The Union has not demonstrated that the Arbitrator's award is deficient under any of these tests. The Arbitrator rejected the Union's contention that the suspension violated Article 30, section c of the parties' agreement. According to the Arbitrator, as it was appropriate for management "to be concerned over how this matter looked to the inmates[,]" the discipline based on an "example to others" was proper. Award at 11.

The Arbitrator also rejected the Union's argument that the suspension violated Article 30, section e. The Arbitrator found that although "there were problems with the scope and accuracy of the Employer's investigation[,]" the errors were not "prejudicial to [the grievant's] defense since the facts herein are undisputed and conclusively establish that [the grievant] did do what he was charged with[.]" Id. at 9-10.

In our view, the Union's exceptions that the award violates Article 30 of the parties' agreement constitute mere disagreement with the Arbitrator's findings and interpretation and application of the parties' agreement. Consequently, these exceptions provide no basis for finding the award deficient. See SSA, 37 FLRA at 772.

B. The Harmful Error Rule Does Not Apply

The Union maintains that because it met its burden of proving that the Agency committed harmful error by failing to follow its own regulations, the award conflicts with 5 U.S.C. § 7701. The Union argues, in this regard, that the Agency violated its regulations by (1) improperly taking a statement from the grievant and (2) failing to conduct a complete investigation. Exceptions at 3. The Union asserts further that the Agency committed harmful error by charging the grievant with an offense that is not contained in the Agency's Standards of Conduct and by failing to consider properly the appropriateness of the penalty.
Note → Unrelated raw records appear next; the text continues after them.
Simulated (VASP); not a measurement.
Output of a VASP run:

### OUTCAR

The harmful error rule of 5 U.S.C. § 7701(c) applies to an arbitrator's resolution of a grievance over performance-based and other major adverse actions covered by 5 U.S.C. §§ 4303 and 7512, respectively. See U.S. Department of the Air Force, Ogden Air Logistics Center, Hill Air Force Base, Utah and American Federation of Government Employees, Local 1592, 35 FLRA 1267, 1269 (1990). The harmful error rule does not apply to other actions, including suspensions of 14 days or less. Accordingly, as the award involves a 1-day suspension, the Union's contention that the award violates 5 U.S.C. § 7701(c) provides no basis for finding the award deficient.

C. The Award Does Not Violate Section 7116(a) of the Statute

The Union claims that the award is deficient because the Union met its burden of proving that the Agency violated the grievant's rights to Union representation. The Union asserts that the Agency violated section 7116(a)(1) of the Statute, "as defined by sections 7101, 7102, 7103, 7114" of the Statute, by obtaining a written statement from the grievant without informing him of his rights to Union representation. Exceptions at 4. The Union further claims that by failing to inform the grievant of his rights, the Agency discouraged membership in the Union, in violation of section 7116(a)(2) of the Statute.

The Arbitrator found the grievant was not denied his rights to representation because the grievant "in fact never asked for Union representation." Award at 12. As the Arbitrator correctly pointed out, the Statute requires a union to be provided an opportunity to be present during an investigatory interview when "'the employee requests representation.'" Id. quoting 5 U.S.C. § 7114(a)(2)(B)(ii). See also Norfolk Naval Shipyard, Portsmouth, Virginia, 35 FLRA 1069, 1077 (1990) ("[T]he right to representation under section 7114(a)(2)(B) attaches only . . . upon a valid request by the affected employee.").

In our view, the Union's exceptions constitute mere disagreement with the Arbitrator's finding that the grievant did not request Union representation. Disagreement with the Arbitrator's evaluation of evidence and findings and conclusions based thereon provides no basis for finding the award deficient. See SSA, 37 FLRA at 774. Accordingly, the exception does not demonstrate that the award is deficient.

D. Conclusions

The Union has not demonstrated that the Arbitrator's award is deficient on any grounds set forth in section 7122(a) of the Statute. Accordingly, we will deny the exceptions.

V. Decision

The Union's exceptions are denied.




FOOTNOTES:
(If blank, the decision does not have footnotes.)